~editor's column
You Cannot Vote Your Way Out of This Mess
Until we understand that faith is upstream from culture which is upstream from politics we will have a government that reflects our lowest common denominator.
There is a problem in the way we think about political change today. Somewhere along the line, we started believing that politics is the primary lever for fixing a broken world. That if we could just vote in the right people, pass the right laws, and repeal the wrong ones, then society would somehow snap back into place. But that is not how real change works. Politics does not lead culture. It follows it. And culture is shaped by something deeper still: faith in God, or lack thereof. Always has been, always will be.
We pour time, energy, and hope into politicians, political parties, and court rulings, thinking they will somehow reverse the moral freefall of our nation. But politics is not the source. It is the reflection. It is the mirror that reveals who we are as a people. Politicians are not moral giants. They are crowd-readers. They watch the polls, they study the trends, they keep one finger in the wind and the other on their re-election strategy. Rarely do they lead unwaveringly with principle. They lead with permission. They do what they think they can get away with and are expected to do to remain decently popular. And that is dictated by the people. If the public has no appetite for truth, do not expect politicians to dish it out.
If politics is downstream from culture, and culture is downstream from faith, then the only way to truly change the direction of a society is to go to the source. That means the Church. That means the pulpit. That means you and me.
The state of our culture is a direct result of the weakness in our faith communities. It is time to stop pretending otherwise. Weak Christian leaders have filled pulpits across the country, more concerned with being liked than being right. More worried about offending politicians than offending God and they have traded orthodoxy for optics. Churches have been built that resemble social clubs and self-help seminars instead of sanctuaries where truth is preached without apology and sin is named without hesitation. And the people sitting under that kind of leadership have become just as weak, confused, compromised, and incapable of withstanding the cultural pressure bearing down on them.
What happens when you have a generation of weak Christians? You raise up a generation of weak business leaders, weak educators, weak influencers, and weak political leaders. People who lack conviction, who are terrified of confrontation, who go along to get along. The decay we see in our political systems did not start with ballots. It started with Bibles collecting dust and pulpits going soft.
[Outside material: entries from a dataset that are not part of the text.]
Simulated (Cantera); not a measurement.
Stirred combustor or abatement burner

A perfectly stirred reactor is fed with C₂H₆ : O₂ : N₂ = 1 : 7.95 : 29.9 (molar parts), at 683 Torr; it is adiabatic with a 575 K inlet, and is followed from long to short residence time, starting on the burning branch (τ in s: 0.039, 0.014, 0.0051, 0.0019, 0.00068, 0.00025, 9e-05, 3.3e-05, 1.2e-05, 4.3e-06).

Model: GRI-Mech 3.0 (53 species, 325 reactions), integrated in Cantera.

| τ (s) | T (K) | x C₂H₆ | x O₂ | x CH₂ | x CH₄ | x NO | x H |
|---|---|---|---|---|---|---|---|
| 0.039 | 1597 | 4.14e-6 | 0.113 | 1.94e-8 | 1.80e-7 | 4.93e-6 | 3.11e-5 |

Look around. The world is lost, but that is no surprise. The bigger tragedy is that Christianity became churchianity and has become silent in the face of that loss. We have abdicated our responsibility to be the conscience of the culture. We have allowed truth to be replaced by tolerance. Confusion grows in the world while clarity fades in the Church. And still, we keep asking why things are not changing.
We cannot expect the culture to uphold standards that the Church no longer teaches. We cannot expect the world to hunger for righteousness when we have been busy watering it down to make it more palatable. And we absolutely cannot expect politicians to fight for values that we have failed to model.
We have a political crisis because we have a faith crisis, not the other way around.